About This Site

This is my space to talk about growing food as a political act. Taking control of even a small portion of your food production is a radical action that can echo into your connection to culture, local community and mental health.

For me growing food is an inherently political issue. We need food to survive and right now we have a food system that is catastrophic to the climate and damaging for many of the people growing it. Generations of laws taking land away from the common people means that gardening is now seen as a middle class hobby rather than a means of challenging global corporate dominance. If working class people have had generations of families without land then why would there be a strong connection to nature and what comes from it. What we grow in our environments gives us a cultural link to produce and from that dishes and recipes which helps create a shared sense of community.

“If it is not available to the poor it is neither radical nor revolutionary”

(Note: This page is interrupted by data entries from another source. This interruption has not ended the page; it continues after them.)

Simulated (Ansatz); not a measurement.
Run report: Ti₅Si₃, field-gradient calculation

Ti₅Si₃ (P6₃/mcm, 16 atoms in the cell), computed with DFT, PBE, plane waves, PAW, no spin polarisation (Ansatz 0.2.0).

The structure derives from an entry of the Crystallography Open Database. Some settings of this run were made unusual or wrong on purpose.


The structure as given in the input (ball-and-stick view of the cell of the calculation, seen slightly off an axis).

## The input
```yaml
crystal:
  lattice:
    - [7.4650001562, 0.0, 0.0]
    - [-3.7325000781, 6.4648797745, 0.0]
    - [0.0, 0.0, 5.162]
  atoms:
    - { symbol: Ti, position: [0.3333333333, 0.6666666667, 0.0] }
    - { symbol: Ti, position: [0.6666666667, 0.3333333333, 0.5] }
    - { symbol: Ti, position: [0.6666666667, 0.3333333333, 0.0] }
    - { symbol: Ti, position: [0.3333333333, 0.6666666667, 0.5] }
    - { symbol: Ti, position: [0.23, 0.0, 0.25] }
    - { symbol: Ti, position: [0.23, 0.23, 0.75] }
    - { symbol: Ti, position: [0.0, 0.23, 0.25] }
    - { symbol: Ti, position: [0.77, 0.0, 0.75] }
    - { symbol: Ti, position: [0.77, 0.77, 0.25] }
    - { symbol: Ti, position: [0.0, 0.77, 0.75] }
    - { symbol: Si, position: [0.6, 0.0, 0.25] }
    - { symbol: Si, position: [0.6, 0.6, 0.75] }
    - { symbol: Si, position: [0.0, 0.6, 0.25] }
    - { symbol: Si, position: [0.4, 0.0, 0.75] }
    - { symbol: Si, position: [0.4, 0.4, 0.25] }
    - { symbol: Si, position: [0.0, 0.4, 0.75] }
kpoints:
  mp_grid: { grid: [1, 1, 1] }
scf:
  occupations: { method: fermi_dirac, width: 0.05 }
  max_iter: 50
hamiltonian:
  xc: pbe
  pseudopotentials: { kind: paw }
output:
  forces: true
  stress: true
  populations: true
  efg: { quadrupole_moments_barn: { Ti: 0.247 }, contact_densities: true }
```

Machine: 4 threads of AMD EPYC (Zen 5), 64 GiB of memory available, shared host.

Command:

For many people growing your own food is not an option, or it definitely doesn’t feel like one. The challenges of growing in a small yard, with a job and a baby in the middle of an city is the reality facing most people. I want to find ways of growing that are cheap and provide my family and neighbourhood with food, and then I want to share how I’m doing it. Although the lack of space is hard, one of the advantages to being in a city is how much easier it is to link with people and communities trying to achieve the same thing. Through exploring and sharing inner city food production I want to contribute to making growing food radical and revolutionary.

Connecting with our own back yard and what grows there gives us a greater appreciation of the value of food and links us to nature. It helps us understand that we’re part of the environment, not separate from it.

In this online space I’ll also be exploring food soverignty, agroecology and permaculture.